STAFF REVIEW of Lichdom: Battlemage (Xbox One)


Saturday, April 23, 2016.
by Brent Roberts

Lichdom: Battlemage Box art While many have not heard of the company Xaviant, their first person mage game called Lichdom: Battlemage has finally made it onto Xbox One after almost 2 years on PC. Priced at $49.99 this is a game characterized as a first person caster where you are given a ridiculous amount of spells and a massive cult army to dispose of in your journey ahead. However, is this game worth the $50 price tag, or has this game's enjoyment gone up in a proverbial puff of smoke? Well let's begin to unlock the mystery behind Lichdom: Battlemage.

You will notice right away that the options are, for lack of a better word, scarce. You have no option to adjust brightness, though you do have the ability to adjust the sound. Instantly this becomes an issue because of the game's naturally dark settings. When a proper light source is lacking you feel a little like Ray Charles or Stevie Wonder in terms of your visibility, which could have been helped by any sort of brightness control.

This can be quite frustrating, as a few times while focused in battle I managed to find the one hole in the floor and fall through it due to lack of visibility, the result being having to respawn quite a distance away and the enemies I just killed came back to life. A brightness slider would have made a world difference in my time with Lichdom: Battlemage. Nevertheless, let's press on.

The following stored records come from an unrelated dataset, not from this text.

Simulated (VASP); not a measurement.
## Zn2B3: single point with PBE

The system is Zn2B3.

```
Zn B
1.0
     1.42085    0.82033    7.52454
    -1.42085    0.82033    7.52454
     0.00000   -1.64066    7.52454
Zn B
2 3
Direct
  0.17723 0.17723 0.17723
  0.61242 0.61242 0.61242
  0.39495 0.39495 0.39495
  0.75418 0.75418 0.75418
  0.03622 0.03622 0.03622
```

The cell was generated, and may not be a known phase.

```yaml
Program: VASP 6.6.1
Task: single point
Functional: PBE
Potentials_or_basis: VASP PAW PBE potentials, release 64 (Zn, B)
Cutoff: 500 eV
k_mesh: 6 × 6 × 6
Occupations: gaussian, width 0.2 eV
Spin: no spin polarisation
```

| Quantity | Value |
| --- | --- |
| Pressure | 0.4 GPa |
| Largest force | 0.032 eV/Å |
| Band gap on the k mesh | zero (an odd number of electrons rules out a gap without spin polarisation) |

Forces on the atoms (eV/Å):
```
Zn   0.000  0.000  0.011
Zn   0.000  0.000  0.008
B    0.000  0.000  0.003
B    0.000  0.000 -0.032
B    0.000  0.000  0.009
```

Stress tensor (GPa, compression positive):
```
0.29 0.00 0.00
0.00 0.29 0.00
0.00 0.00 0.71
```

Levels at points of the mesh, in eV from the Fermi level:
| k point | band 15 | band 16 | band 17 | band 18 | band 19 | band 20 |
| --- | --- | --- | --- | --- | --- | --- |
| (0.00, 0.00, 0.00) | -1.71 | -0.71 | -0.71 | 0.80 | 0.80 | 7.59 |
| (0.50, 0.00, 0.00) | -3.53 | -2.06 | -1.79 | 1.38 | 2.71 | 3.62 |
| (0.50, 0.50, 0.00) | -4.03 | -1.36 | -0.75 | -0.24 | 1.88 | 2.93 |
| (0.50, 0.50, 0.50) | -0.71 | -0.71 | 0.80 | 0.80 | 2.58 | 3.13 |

As you begin your journey you will notice first off that the control scheme is somewhat troublesome, and at times it feels as if it's borderline unplayable. As a default, your control sensitivity starts out under the '4' setting, but you will quickly set it to '1' just to be able to focus on not running into walls. Even when setting the sensitivity is this low you will notice that walking makes you almost feel as if you're flying, and running makes you feel like you're going into light speed.

The next issue you'll come across is that there is no targeting marker at all. None. Instead, you are given what almost equates to an 'auto lock-on' feature that is based off in relation to the enemy you're facing. You don't see the lock on, but it's there and you can't toggle your target unless you decide to go after another enemy by changing focus completely. When you're talking about having multiple enemies in the distance, it's very hard to auto target and switch when your control scheme feels like it's had 20 shots of espresso.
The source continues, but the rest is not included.